First of all, I think that the notion of freedom, as many Americans value it, is virtuous, but can also lead to some economic issues. It is important that people enjoy autonomy and the ability to choose for their personal development, growth and sense of well being. All this, however, needs to be balanced with the common good and the respect of other people’s freedoms. Hence, personal rights need to be balanced with personal responsibility towards the well being and development of others.
Additionally, I find that when the idea of libertarianism is applied to economics, it falls somewhat short. In fact, libertarianism has produced such a monetary gap between someone with little to medium economic means and the media tycoon mentioned in the book, that the former would unquestionably have a critically more restricted financial freedom and, therefore, choice than the latter.
Furthermore, this economic inequality could actually backfire. People will trade so long as they have something to gain from the transaction. When “no one can improve without someone else being worse off,” (Olin Wright and Rogers 42) then Pareto Optimality has been reached.

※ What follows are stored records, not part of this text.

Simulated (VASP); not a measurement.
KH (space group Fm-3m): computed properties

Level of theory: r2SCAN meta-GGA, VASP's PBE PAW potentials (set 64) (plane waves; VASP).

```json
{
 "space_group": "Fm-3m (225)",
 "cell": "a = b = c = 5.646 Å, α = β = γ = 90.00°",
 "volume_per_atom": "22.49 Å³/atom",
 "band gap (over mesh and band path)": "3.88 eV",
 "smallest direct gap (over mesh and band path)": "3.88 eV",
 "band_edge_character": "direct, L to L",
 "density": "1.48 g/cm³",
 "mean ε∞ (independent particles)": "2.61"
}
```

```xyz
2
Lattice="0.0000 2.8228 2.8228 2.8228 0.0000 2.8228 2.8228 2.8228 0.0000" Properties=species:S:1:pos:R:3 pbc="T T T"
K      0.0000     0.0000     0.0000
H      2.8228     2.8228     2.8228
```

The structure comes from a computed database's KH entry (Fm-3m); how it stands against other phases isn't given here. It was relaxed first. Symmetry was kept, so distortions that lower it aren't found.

When people from the working poor have exhausted their tradable assets, they have only their skills and labor left to trade. These people may be forced to accept two or more jobs to survive financially, but they will be worse off in terms of their well-being or prosperity, as the book puts it. They will have less time to relax and recharge after a hard day, to spend with family, and to follow their personal interests.
Consequently, what stunned me was the amount of financial disparity there is reported between the richest people in this society and the poorest ones. I was especially surprised by empirical data and ratios of American CEO to average worker salaries.
Something I definitely agree with is that the free market economy drives much innovation and growth. For example, ever since the iPad became popular in 2010, many other brands started making tablets. To compete with each other, all these brands had the incentive to innovate their products with newer and better features. Yet, there is at least one drawback. If the leading firm in an oligopoly is well ahead of the others and perceives no threat, it will have less of an incentive to invest in innovation. It would only do so if it had to reassert itself as the leading company after another had drawn near.
Although I do agree with this point, I do not agree with the arguments against state interference in the market. It was helpful for me to read this segment, because I did not always understand why certain people do not wish the government to engage in the economy. I can understand the points of the state incompetence thesis and the state malevolence thesis, but I believe that if the government is offering to make life financially easier for lower classes then its concrete proposals should be taken into consideration and given some weight.
Olin Wright, Erick, and Joel Rogers. American Society: How it Really Works. New York: Norton, 2011. Print.